The San Francisco man, Ross Ulbricht, was sentenced by US District Judge Katherine Forrest in a New York court after his conviction in February on seven charges including narcotics distribution and conspiring to commit computer hacking and money laundering.

The judge said the Silk Road enterprise, which enabled more than $200 million (183.34 million euros) in online drug sales using the bitcoin digital currency, had resulted in at least six drug-related deaths. She also cited five people Ulbricht tried to have killed at a cost of $650,000.

Forrest also demanded the forfeiture of $183.9 million in profits made from the Silk Road site, which Ulbricht, 31, operated from 2011 until his arrest in October 2013, using the alias "Dread Pirate Roberts," taken from the film "The Princess Bride."

Ulbricht's lawyer, Joshua Dratel, said an appeal against the life sentence would be made, calling the verdict "unreasonable, unjust and unfair."

Prosecutors had called for more than the 20-year mandatory minimum for such offenses, but had not demanded the life sentence.

Dark market

Ulbricht told the judge before sentencing that he had not built the website out of greed, and denied all wrongdoing.

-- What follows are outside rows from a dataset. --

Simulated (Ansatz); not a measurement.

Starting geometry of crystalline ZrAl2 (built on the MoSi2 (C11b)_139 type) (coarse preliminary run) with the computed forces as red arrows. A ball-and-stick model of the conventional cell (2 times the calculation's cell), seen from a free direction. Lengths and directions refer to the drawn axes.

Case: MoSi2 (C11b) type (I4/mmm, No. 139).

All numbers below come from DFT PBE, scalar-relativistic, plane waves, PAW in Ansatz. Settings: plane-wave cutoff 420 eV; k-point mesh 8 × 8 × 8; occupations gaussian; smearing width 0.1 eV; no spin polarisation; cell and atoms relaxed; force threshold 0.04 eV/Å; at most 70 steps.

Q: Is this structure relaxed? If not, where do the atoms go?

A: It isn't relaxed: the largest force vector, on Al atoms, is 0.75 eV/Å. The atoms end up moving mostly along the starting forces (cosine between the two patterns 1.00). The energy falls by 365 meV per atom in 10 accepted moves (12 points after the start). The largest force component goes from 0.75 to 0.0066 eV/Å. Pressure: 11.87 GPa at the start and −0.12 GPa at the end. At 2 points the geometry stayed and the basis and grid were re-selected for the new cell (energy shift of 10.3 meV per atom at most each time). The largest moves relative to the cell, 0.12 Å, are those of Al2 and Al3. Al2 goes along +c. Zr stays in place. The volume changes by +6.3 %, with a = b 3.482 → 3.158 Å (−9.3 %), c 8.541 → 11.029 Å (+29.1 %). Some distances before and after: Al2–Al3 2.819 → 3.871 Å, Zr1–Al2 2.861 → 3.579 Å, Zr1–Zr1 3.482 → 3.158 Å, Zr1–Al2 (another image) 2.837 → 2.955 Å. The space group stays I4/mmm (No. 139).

He said he had wanted "to empower people to make choices in their lives and have privacy and anonymity."

This account was rejected by Forrest, who said Ulbricht was "no better a person than any other drug dealer," citing written evidence in which he admitted to running a "goddamn multi-million-dollar criminal enterprise."

The Silk Road website used the Tor network - a system allowing users to communicate anonymously on the internet - and the bitcoin currency to allow drugs and other illicit goods to be traded easily by dealers in more than 10 countries in North America and Europe.

Prosecutors said the website generated more than $214 million in sales, and created a blueprint for other so-called "dark market" websites trading in a range of illegal products.

Such sites pose a massive challenge to law enforcement agencies, as they are almost impossible to monitor, and enable the operators and users to keep their identities and locations a secret.